This repository contains a Python codebase for an experimental data-mining algorithm designed to identify root causes in log data. Its aim is to evaluate the algorithm's effectiveness in a practical setting.
To get the project up and running on your machine, follow these steps:
- Clone the repository to your local machine.
- Ensure that Docker is installed and running on your system.
- Navigate to the root directory of the project via the command line.
- Execute the command ./notebook-container up. This will build and run a Docker container specifically for this project.
- Once the container is running, access the Jupyter Notebook environment by visiting http://localhost:8888 on your web browser.
- In the /notebooks directory, you will find an example Jupyter Notebook that demonstrates the use of the code with an Android log dataset.
from search import RootCauseSearch
from settings import SearchStrategy, SearchSettings
from output import DisplayNotebookOutput
# Refer to the Jupyter Notebook for all optional parameters.
search_settings = SearchSettings(
dataset_name='my_log_data',
storage_dir='../storage',
source_csv_file='../storage/my_log_data.source.csv', # Path to the CSV file containing the log data
drain_config_file='../drain3.ini',
output=DisplayNotebookOutput(), # Replace with "DisplayNoOutput" for result objects only.

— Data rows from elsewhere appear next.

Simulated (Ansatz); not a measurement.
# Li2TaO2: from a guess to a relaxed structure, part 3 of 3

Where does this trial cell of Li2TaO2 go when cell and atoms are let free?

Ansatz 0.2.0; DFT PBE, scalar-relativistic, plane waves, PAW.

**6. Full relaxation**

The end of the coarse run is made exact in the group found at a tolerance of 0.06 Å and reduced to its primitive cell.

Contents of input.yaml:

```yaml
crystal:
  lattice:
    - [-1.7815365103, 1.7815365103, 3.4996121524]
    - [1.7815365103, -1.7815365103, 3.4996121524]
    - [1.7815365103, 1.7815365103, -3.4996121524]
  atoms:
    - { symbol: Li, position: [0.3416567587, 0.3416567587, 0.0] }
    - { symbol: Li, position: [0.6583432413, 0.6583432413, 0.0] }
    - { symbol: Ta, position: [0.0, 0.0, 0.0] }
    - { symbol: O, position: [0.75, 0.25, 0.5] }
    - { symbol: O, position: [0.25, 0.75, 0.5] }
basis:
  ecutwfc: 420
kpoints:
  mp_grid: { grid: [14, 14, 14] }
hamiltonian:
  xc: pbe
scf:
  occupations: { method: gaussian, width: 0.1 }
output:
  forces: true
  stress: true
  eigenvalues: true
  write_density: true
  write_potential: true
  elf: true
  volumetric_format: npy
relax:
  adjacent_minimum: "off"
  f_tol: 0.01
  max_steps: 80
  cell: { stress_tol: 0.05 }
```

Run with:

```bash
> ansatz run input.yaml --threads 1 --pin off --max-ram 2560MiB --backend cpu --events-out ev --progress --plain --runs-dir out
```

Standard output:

strategies=[SearchStrategy()]
)
root_cause = RootCauseSearch(search_settings)
# Analyze the log data to find root causes for an error message at line 542657.
root_cause = root_cause.search(542657)
Please ensure that the CSV file passed to the algorithm contains the required columns:
line_id
, timestamp
, service
and content
.
This project is licensed under the MIT License - see the LICENSE file for details.